Product Rule of x = r cos()

[TheDoorsOfMe]

Homework Statement

r = r(t)
$$\theta$$ = $$\theta$$(t)

x = r cos($$\theta$$)

dx/dt =dr/dt cos($$\theta$$) - r sin($$\theta$$) d$$\theta$$/dt

The Attempt at a Solution

Where does the d$$\theta$$/dt come from at the end of the derivative? I know I'm using product rule here because r and theta are both functions of t. But, the derivative of cos is just -sin. Why would there be a d$$\theta$$/dt at the end?

 

[gabbagabbahey]

. But, the derivative of cos is just -sin. Why would there be a d$$\theta$$/dt at the end?

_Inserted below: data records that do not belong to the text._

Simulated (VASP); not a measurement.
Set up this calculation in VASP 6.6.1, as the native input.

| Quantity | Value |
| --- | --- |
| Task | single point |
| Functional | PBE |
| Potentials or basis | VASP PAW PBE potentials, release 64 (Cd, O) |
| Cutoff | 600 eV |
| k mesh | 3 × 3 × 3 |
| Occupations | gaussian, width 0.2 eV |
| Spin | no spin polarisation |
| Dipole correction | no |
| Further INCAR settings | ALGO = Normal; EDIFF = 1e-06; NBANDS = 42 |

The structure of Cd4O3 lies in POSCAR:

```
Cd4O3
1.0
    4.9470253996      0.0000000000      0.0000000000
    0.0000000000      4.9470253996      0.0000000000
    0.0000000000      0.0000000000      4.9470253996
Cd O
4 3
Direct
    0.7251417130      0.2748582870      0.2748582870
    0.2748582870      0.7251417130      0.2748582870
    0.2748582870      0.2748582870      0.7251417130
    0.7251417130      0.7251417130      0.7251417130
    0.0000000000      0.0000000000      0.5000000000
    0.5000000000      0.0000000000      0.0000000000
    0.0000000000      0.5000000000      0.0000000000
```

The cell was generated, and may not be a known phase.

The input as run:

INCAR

No, $\frac{d}{d\theta}\cos\theta=-\sin\theta$ but $\frac{d}{dt}\cos\theta=\left(\frac{d}{d\theta}\cos\theta\right)\left(\frac{d\theta}{dt}\right)$ via the chain rule.

 

[Mark44]

Homework Statement

r = r(t)
$$\theta$$ = $$\theta$$(t)

x = r cos($$\theta$$)

dx/dt =dr/dt cos($$\theta$$) - r sin($$\theta$$) d$$\theta$$/dt

The Attempt at a Solution

Where does the d$$\theta$$/dt come from at the end of the derivative? I know I'm using product rule here because r and theta are both functions of t. But, the derivative of cos is just -sin. Why would there be a d$$\theta$$/dt at the end?

Chain rule.
d/dt(cos(theta)) = -sin(theta)*d(theta)/dt

 

[TheDoorsOfMe]

oooooooooooooohhhhhhhhhhhh! man I'm kinda disappointed I didn't see that one : ( oh well. Thank very much guys!